This is Not Your Clubhouse

Do you remember building a clubhouse in the back yard as a kid? It might have been an old sheet thrown over some propped-up sticks, or a hollow space under a bush, or if you were very lucky, a real live tree house your parents helped you build. But whatever and wherever your little fort was, it was yours, and maybe you'd let a few friends in. It would be your clubhouse; the place you'd go to conspire against parents and teachers and to say all the nasty things about the school bullies that you couldn't say to their faces without risking bodily injury.

It wasn't a place to be yourself; it was a place to be more than yourself. It was a place where you set the rules and things that would be unutterable, even unthinkable at home or on the playground, could be giggled over and mocked and made manageable.

I’ve been often reminded of a good friend's clubhouse - some scrap lumber nailed together into a little hut we could barely fit into at 10 years old – while trying to participate in prolife activities, from protests to volunteer counseling to internet debate. One summer spent attempting to work with a particular prolife group – I won’t be naming names here, that’s not the point – comes first and foremost to mind. My elementary-school friend and I would sit in her clubhouse and write nasty little ditties about another girl who picked on us both, and draw exaggeratedly ugly pictures of her (I think, trying to look back objectively, that she was actually rather pretty). The prolifers of this group would rant about everyone opposed to their belief system.

That ended up including a whole lot of people.

Of course, they said that all prochoicers were self-obsessed, ignorant, immoral, utterly awful people. Now, I know they're not. I suspect the prolifers who were saying it know they're not. My best friend is prochoice; and sheltered as they may attempt to be, I can't believe these very traditional prolifers don't know at least one good person who's also prochoice, too. So that's an exaggeration and a generalization; but to a point it's fair within the context. It's like the very ugly drawings of the very pretty girl who was also a bully; it's not supposed to be accurate, it's supposed to make you feel better. This is the prolife clubhouse, after all.

Unfortunately, though, it didn't stop there. Anyone who wasn't Christian, and more specifically their stripe of Christian, was ignorant and mislead and probably had ulterior motives in anything they said or did. Anyone who supported sex ed in schools, they said, was promoting abortion and the moral decay of our country. Then there was the rant about girls today wearing 'immodest' clothing, and of course we've got to get a jab or two in at the political liberals and the feminists. And the animal rights folks. And the atheists, the agnostics, and the gays and the pagans (who are really just closet devil-worshippers, after all.)

I have a message for all the traditional, conservative, and Christian prolifers who want to use the prolife movement as a forum to vent their frustrations about alternative religions and lifestyles and liberal politics, about short skirts and new math.

This is not your clubhouse.

This is the prolife clubhouse. We who come here are here for one reason; because we believe all children conceived have a right to keep their lives. We're human here, yes, and we're going to rant and rave and occasionally and let off some steam - but not about each other.

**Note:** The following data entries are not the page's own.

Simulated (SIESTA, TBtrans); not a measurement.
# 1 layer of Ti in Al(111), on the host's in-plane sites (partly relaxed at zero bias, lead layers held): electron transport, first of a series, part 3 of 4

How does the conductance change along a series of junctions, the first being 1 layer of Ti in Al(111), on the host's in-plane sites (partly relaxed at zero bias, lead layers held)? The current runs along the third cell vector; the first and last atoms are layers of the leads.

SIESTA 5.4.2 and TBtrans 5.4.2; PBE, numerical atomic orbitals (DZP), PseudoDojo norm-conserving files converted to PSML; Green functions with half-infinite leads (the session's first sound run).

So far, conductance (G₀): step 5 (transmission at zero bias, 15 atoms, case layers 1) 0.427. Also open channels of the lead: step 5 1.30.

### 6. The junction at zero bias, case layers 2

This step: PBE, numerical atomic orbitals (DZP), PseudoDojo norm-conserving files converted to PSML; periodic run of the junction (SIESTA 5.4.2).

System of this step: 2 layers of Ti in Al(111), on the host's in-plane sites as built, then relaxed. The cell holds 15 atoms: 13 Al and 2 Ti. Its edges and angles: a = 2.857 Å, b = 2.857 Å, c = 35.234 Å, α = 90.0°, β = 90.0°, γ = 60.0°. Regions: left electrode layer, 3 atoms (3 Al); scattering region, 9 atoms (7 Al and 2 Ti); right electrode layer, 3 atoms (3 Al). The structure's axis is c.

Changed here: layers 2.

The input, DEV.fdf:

Because that’s the other important thing about clubhouses; they're supposed to be about loyalty. Secret handshakes, pricking yourselves with sewing needles so you can become blood brothers, and swearing you'll be best friends forever. They're about keeping each other's secrets, accepting each other's weaknesses, being a united front against the bullies of the playground or the world.

In the prolife clubhouse there are Christians of all denominations, and political conservatives, and traditional family sorts. Lots of them, and they’ve done a lot of good. But there are also pagans, and gays, and atheists and political liberals. There are girls with tattoos wearing short skirts; there are guys with tattoos wearing short skirts sometimes, too. There are tree-hugging dirt-worshippers and Jesus freaks. We're all here because we agree that abortion is a great big ugly bully. And just like when we were kids in our clubhouses and needed the geeky girl who could do everybody's math homework, and the boy whose mom always made brownies, and the almost popular kid who'd tell the rest of the kids to back off when any of us were getting picked on - we need each other. All of us.

You may not see it, but we've all built this clubhouse. There's a whole lot of conservative Christian wood making the frame it, but there are the atheistic, scientific nails holding the structure together, too - because we need the zeal of the faithful, but we also need the scientific proof to show the rest of the world. That girl in the short skirt is a doorway, through which the rest of the skeptical, short-skirt wearing world may walk - and we want to invite them in, because they're the ones at risk of choosing abortion. That liberal politician who works with everybody on all sides is the tree our clubhouse is built in, with roots in our communities, and the strength to support us. The folks with religions and lifestyles outside the mainstream are our windows, showing us new perspectives.

And you've got to admit, without nails to hold it together and a door to walk in through and windows to see out from, without a place to be built on, you'd have a pretty pathetic clubhouse - more like a rickety old box.

So if you want to make the prolife movement exclusive - if you want your clubhouse to be the politically conservative, Christian, homophobic, reactionary, anti-pagan, pro-chastity, wearing-turtlenecks-in-June club - then have fun in your box.

But this, the prolife movement, is not your clubhouse. You are not welcome to use it as your clubhouse, to scorn and scold the rest of us. You are not welcome to turn it into an unwelcoming place that others are afraid of; you are not welcome to divide us. Bullies are not allowed here.

Because this prolife clubhouse belongs to all of us, but more importantly, it belongs to more than 40 million more of us who will never be Christian or pagan, liberal or conservative, gay or straight, who can't show off their bodies or modestly conceal them because their bodies were brutally destroyed. They won't ever build clubhouses in their back yards; they won't ever have back yards, or best friends, or bullies or brownies or math homework. To the world, they're nameless and faceless and non-existent, but they shouldn't be to us. They're the reason why we built our clubhouse; they're our blood brothers and our soul sisters and our best friends forever, who we never got to know.

We're here for them. We’re here to stand against abortion, to speak for those whose who have been denied a voice, a vote, a life - and if you want to be part of our clubhouse, you need to recognize that that's the biggest deal there is. Their deaths are something bigger and deeper and more important than any political philosophy or moral theory or religion.

Anyone, any type of person at all, who can remember that, is welcome in our clubhouse. Anyone who can't, isn't. Please feel free to take your toys and go home; we're not here to play.